Snapper is a freely distributed and open source command-line utility that allows users to manage filesystem snapshots under any GNU/Linux operating system. It supports the Btrfs filesystem, as well as LVM (Logical Volume Manager).
Snapshots can be compared, restored and deleted
After creating snapshots with the Snapper tool, you will be able to compare, restore and delete them. In other words, it’s like the Time Machine application for the Mac OS X operating system, but without a graphical user interface (GUI).
Snapper has been designed in such a way that it allows regular users and system administrators alike to view older versions of the files stored on a drive and revert changes made to them. Basically, you will be able to “travel” back in time to compare files, similar to the Time Machine application for the Mac OS X operating system.
Getting started with Snapper
To install the Snapper software on your GNU/Linux operating system, you will have to download the latest release of the software, save the archive on your Home directory, extract its contents using an archive manager utility.

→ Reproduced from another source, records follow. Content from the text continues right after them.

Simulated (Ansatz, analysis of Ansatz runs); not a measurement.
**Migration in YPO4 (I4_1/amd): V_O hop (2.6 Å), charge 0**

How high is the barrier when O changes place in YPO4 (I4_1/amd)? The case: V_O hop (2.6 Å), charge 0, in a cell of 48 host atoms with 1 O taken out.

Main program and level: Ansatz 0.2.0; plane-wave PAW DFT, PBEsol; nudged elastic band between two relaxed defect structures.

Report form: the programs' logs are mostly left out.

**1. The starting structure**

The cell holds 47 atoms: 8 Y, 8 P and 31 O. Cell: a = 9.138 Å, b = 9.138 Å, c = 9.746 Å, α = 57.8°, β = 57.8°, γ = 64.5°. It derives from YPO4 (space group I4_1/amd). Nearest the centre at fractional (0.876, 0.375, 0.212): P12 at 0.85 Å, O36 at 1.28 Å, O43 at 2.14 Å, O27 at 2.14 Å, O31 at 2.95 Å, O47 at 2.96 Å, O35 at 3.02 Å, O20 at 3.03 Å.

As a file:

Open a terminal emulator application and navigate to the location of the extracted archive files using the ‘cd’ command (e.g. cd /home/softpedia/snapper-0.2.4), where you will have to run the ‘./configure && make’ command to configure and compile the program, followed by the ‘sudo make install’ command to install it system wide.
After installation, execute the ‘snapper --help’ command to view available options, as well as the usage message. These will allow you to suppress normal output, increase verbosity, operate without D-Bus, set the name of the configuration file in use, specify the table style, display times and dates in ISO and UTC formats, the type of snapshots to list, and type for snapshot.